BOE Heard Traders’ Currency-Rigging Concerns Years Ago
Bank of England officials knew of concerns the foreign-exchange market was being manipulated as early as July 2006, more than seven years before regulators opened formal probes into alleged rate-rigging.
The BOE yesterday releasedminutes of central bank meetings with traders from some of the world’s biggest banks where they discussed concerns that currency benchmarks such as the WM/Reuters 4 p.m. London fix were being manipulated. The central bank suspended an employee amid an internal investigation into allegations its officials condoned rigging, according to a separate statement.

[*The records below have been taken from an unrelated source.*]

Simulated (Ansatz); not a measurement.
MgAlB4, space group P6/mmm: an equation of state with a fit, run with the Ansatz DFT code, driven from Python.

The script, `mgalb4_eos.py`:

At a July 4, 2006, meeting led by BOE chief dealer Martin Mallett at Smiths of Smithfield, a celebrity-chef-owned restaurant in the City of London, attendees said there was “evidence of attempts to move the market around popular fixing times by players that had no particular interest in that fix,” according to the minutes. “‘Fixing business’ generally was becoming increasingly fraught due to this behavior.”
The notes raise questions about whether the BOE could have done more to stop practices at the heart of investigations by authorities around the world of allegations traders colluded to rig rates. Foreign-exchange benchmarks like WM/Reuters are used to compute the day-to-day value of holdings and by index providers. Even small movements can affect the value of what Morningstar Inc. estimates is around $3.6 trillion in funds. The minutes also show central bank officials had heard of the issues long before a 2012 meeting, which was reported by Bloomberg News last month and spurred criticism by lawmakers.